The growth of the digital economy throughout the world has been very beneficial to consumers, allowing many to pay for most transactions with the use of a card linked to a financial account or even through a contactless payment conducted via electronic device. However, the creation of financial data collected as a result of these payment methods, so that money can be routed from financial institutions to retailers, has increased the risk of that private data being stolen by hackers. This has focused the attention of most businesses on the concept of cybersecurity, a topic that we’ve written about here on IPWatchdog in the past.
Most of our readers will be familiar with many of the major corporations that have been hit by major data breaches in the past year or two. Target’s hacking scandal in the early stages of 2013 brought mainstream attention to the cybersecurity issue but other huge businesses like Neiman Marcus, UPS, Dairy Queen, Sony and Home Depot have all been targeted in recent months.
Also among the major hacking targets of 2014 was JPMorgan Chase, America’s largest bank in terms of assets. This underscores a growing concern in the fight against data theft: as cyber attacks grow in complexity, hackers are likely to stop targeting retailers and other stores and start to target the banks themselves. If they’re successful, this could have catastrophic consequences on our economy and global financial systems.

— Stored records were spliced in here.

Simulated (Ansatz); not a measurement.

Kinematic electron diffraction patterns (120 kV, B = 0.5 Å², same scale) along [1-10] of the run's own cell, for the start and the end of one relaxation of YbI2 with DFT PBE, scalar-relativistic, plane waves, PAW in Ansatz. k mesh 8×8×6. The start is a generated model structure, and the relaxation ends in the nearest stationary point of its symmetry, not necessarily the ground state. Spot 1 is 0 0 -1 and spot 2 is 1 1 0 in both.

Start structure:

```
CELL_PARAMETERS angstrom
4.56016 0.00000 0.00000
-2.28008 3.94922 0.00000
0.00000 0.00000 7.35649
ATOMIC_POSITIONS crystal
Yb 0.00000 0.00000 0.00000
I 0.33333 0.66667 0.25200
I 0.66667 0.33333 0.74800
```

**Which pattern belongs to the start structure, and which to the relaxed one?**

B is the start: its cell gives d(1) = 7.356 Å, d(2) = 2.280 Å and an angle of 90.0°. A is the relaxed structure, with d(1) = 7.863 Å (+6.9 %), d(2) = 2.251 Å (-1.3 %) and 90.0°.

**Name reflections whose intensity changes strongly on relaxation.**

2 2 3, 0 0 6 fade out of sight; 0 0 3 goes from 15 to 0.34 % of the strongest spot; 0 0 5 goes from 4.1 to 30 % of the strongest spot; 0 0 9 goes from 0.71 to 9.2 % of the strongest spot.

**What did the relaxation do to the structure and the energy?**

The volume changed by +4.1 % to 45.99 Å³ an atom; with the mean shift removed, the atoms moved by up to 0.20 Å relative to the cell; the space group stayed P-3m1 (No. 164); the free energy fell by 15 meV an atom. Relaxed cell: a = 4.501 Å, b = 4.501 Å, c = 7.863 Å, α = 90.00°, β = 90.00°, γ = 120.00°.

Banks Work to Cover the Rising Costs and Risks of Cybersecurity
Many members of the public are growing wise to the increasing threat of cyber attacks on their place of employment or even their personal lives. A recent study of American professionals conducted by Opinion Matters for GFI Software, an IT solution developer, found that 46 percent of respondents were victimized by a cyber crime within the past year. The survey also discovered that 43 percent of respondents thought that banks would be the greatest target for hackers and identity thieves in the coming year.
Even with this growing concern about cybersecurity risks at banks, American consumers still hold a lot of trust in these financial institutions. An infographic released by the American Bankers Association indicates that 73 percent of consumers trust banks to keep their payments safe. By contrast, only one percent trusts telecom companies, two percent trust retailers and eight percent trust alternative payment providers like PayPal. Of course, the account holders at a financial institution haven’t felt the same burn that the banks themselves have; the ABA infographic reports that, although bank consumers are liable for none of the damages of fraud, 83 percent of banks receiving reimbursement for fraud received less than 10 cents for every dollar stolen. Almost half received less than a penny on the dollar in reimbursement. This money includes anything stolen from financial accounts as well as the millions of dollars spent to issue new debit and credit cards to consumers.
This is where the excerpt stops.